According to the World Bank, India’s Gini Index stands at 25.5, making it the fourth most equal country in the world, after the Slovak Republic, Slovenia and Belarus.
Gini Index

- The Gini Index measures how much the distribution of income or consumption deviates from perfect equality
- The Gini index, or Gini coefficient, was developed in 1912 by Italian statistician Corrado Gini.
- It measures how income, wealth, or consumption is distributed among individuals or households in a country. It reflects the degree of inequality, not the absolute levels of income or wealth.

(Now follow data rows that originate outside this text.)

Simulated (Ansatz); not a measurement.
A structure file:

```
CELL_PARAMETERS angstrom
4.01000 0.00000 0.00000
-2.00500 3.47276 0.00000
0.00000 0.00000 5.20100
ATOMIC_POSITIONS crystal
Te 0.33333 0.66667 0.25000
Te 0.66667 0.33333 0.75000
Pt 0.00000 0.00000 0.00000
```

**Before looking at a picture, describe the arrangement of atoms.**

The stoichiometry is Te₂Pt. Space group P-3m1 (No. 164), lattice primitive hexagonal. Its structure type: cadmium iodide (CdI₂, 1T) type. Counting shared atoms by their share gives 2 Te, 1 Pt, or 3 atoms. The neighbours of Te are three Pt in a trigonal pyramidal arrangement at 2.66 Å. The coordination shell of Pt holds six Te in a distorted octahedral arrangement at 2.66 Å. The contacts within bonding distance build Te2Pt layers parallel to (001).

- It ranges from 0 to 100:
- 0 = perfect equality (everyone has the same income)
- 100 = absolute inequality (one person has everything, others have nothing)
- The higher the Gini Index, the more unequal a country is.
- The Gini Index is often illustrated using the Lorenz Curve:
- The diagonal line represents perfect equality.
- The Lorenz Curve shows actual income distribution.
- The Gini Index measures the gap between the two curves as a percentage of the total area under the diagonal.
- A larger gap between the Lorenz curve and the line of equality means greater inequality.
Key Highlights from the Gini Index 2025 Report

- India ranks 4th globally on the Gini Index with a score of 25.5, behind only the Slovak Republic (24.1), Slovenia (24.3), and Belarus (24.4).
- India is more equal than all G7 and G20 countries, including China (35.7), USA (41.8), and the UK (34.4).
- The term “most equal country” describes a nation where income and consumption are distributed more evenly among its population
- Out of 167 countries assessed, India falls into the “moderately low” inequality category — and is very close to the “low inequality” group.
- Globally, just 30 countries fall into the “moderately low” inequality category, including several European countries with strong welfare systems.
- This is a significant achievement for a country of India’s size and diversity, reflecting policies focused on reducing inequality and poverty.
- India lifted 171 million people out of extreme poverty.
- The share of the population living on less than $2.15/day dropped from 16.2% in 2011–12 to just 2.3% in 2022–23.
Reasons behind it
India’s progress towards greater income equality is backed by a series of focused government initiatives.
- PM Jan Dhan Yojana: Financial inclusion has been at the heart of India’s social equity push. As of June 25, 2025 over 55.69 crore people hold Jan Dhan accounts, giving them direct access to government benefits and formal banking services.
- Aadhaar and Digital Identity: Aadhaar has enabled the creation of a unique digital identity for
- residents across the country.
- Direct Benefit Transfer (DBT): The DBT system has streamlined welfare payments, reducing leakages and delays. Cumulative savings have reached ₹3.48 lakh crore as of March 2023, reflecting its efficiency and scale.
- Ayushman Bharat: Access to quality healthcare is key to improving social equity. The Ayushman Bharat scheme provides health coverage of up to ₹5 lakh per family per year.
- PM Vishwakarma Yojana: Traditional artisans and craftspeople are vital to India’s economic and cultural fabric.